Physical Deployment & Operational Requirements
Summary
The layers described so far (presentation, business and database) are simply
a convenient way to describe the logical grouping of related components. They
are conceptual rather than physical divisions. How you deploy the actual DLLs
into tiers is driven by how the layers interact with each other and the
different requirements they have in terms of security, operations, and
communication. How you deploy applications depends on many factors such as the
kind of the application being deployed (ASP.NET vs. Windows Forms), the user
base of the application, scalability, performance requirements, organizational
policies, and other factors. In general, a number of physical deployment
patterns can be identified for specific kinds of applications, especially
Internet-base applications.
Physical tiers represent the physical division between the components of your
application, and may or may not map directly to the logical tiers or layers used
to abstract the different kinds of functionality in the application. Physical
tiers may be separated by firewalls or other security boundaries to create
different units of security context. There are two main families of physical
tiers - farms and clusters. A farm consists of identically configured and
extendable set of servers sharing the workload, whereas a clusters is a
specialized set of servers designed to handle failures of individual servers
gracefully.
In general, a number of common infrastructure deployment blocks can be found
in many application deployment environments:
A web-farm is a load-balanced set of web servers. A number of technologies
can be used to implement load-balancing solutions including hardware solutions
(Cisco, Nortel switches and routers), and software solutions such as NLB which
is a feature of Windows Servers. In either case, the principle is the same: a
user makes a request, and the request is services by one of the available
servers, and if one server fails, the load-balancing solution (whether hardware
of software) will remove the failed server from the list of available servers.
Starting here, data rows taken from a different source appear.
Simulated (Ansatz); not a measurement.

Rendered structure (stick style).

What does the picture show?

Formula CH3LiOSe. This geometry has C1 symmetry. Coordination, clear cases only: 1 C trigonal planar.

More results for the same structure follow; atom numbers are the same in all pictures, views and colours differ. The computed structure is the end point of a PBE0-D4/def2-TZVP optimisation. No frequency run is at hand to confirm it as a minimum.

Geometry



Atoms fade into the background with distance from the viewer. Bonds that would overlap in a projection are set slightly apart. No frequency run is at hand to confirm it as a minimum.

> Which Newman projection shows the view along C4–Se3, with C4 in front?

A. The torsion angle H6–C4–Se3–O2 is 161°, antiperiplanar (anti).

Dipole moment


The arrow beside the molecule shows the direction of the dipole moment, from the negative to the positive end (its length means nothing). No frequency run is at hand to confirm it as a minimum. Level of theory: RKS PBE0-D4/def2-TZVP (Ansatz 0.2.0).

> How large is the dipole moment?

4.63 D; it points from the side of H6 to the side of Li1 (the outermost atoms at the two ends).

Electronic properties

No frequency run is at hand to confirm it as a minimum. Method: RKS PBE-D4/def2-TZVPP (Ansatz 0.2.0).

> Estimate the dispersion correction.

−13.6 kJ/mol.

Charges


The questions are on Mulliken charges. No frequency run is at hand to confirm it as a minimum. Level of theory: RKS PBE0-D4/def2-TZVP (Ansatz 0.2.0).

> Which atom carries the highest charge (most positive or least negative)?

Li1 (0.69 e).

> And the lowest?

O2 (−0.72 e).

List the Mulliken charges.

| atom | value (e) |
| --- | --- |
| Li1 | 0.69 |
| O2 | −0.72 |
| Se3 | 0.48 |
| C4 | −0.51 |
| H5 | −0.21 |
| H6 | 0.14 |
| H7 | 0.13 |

Load-balancing can achieve high scalability and availability when incoming
requests have no affinity to any server, i.e., requests can be serviced by any
server.
Consider the following issues when designing web-based solutions that will be
deployed in a web-farm:
- Session State
ASP.NET solutions can be configured to store session data out-of-process on
a remote IIS server, or in a database.
- View State
View state is used in ASP.NET to maintain UI consistency between post-back
requests. View state is implemented as a hidden form field and can be
secured using encryption. In a web-farm environment, this requires
consistency between settings in the machine.config file on each server in
the farm.
- SSL Communication
If you are using SSL to encrypt communication between the client and the web
farm, you need to ensure that affinity is maintained between the client
and the particular web server with which the client established an SSL
session. To maximize scalability and performance, you may choose to use a
separate farm for HTTPS connections, allowing you to balance HTTP requests
with no affinity, but maintain sticky sessions for HTTPS requests.
Application farms are similar to Web farms but they are used to load-balance
requests for business components across multiple application servers. If your
business components are designed to be stateless, you can implement
load-balancing using Windows Network Load Balancing (NLB) as each request can be
serviced by any of the identically configured servers in the farm.
Database clusters are used to provide high availability of database servers.
When designing .NET applications that will connect to a database hosted in a
cluster, you should take extra care to open and close connections as you need
them, and not hold on to open connection objects. This ensures that ADO.NET can
reconnect to the active database-server node in case of a failover in the
cluster.
You can also deploy components to rich clients. Rich clients usually imply
the ability to authenticate users as well as the ability to maintain
session-related state in memory. On the other hand, thin clients manage HTML or
even simpler UI models, so they are not typically considered a deployment target
for your components.
As an application architect, one of the most important decisions to take will
be where to physically deploy components in your application. As with all aspect
of application architecture, physical deployment decisions involve trade-offs
between performance, reusability, security, and many other factors. Enterprise
policies in large companies can also affect your deployment decisions. As an
example of how physical deployment affects application architecture, you may
decide that business-critical data should not be accessed from components
exposed to the Internet - they should only be accessed from a separate layer of
components operating from behind a firewall. The following sections discuss
overall issues relating to physical deployment of application components:
When deciding on the physical architecture, keep one thing in mind: distributing
components results in a performance hit. The decision to deploy components
together or distribute them is affected by the following general factors:
Consider the following security factors when deciding how to deploy
components:
- Location of sensitive data and resources
Certain business libraries, encryption keys, and other sensitive resources
can only be deployed in certain security contexts. For example, encryption
keys must not be stored on user's desktop computers. You may also want to
prevent access to sensitive resources from components deployed in less
trusted zones. For example, you may not want to allow database access from
your Web farm but may instead require a separate layer of components
operating from behind a firewall to do all database access.
- Increased Security Boundaries
By distributing components over several tiers, you introduce more security
obstacles to potential hackers.
- Security context of running code
Physically distributing components may cause them to run in different
security contexts. For example, a component in a business tier may run under
a service account whereas a component under IIS may run under an
authenticated account. If you distribute components, you have to decide how
to manage identity flow, impersonation and auditing of actions.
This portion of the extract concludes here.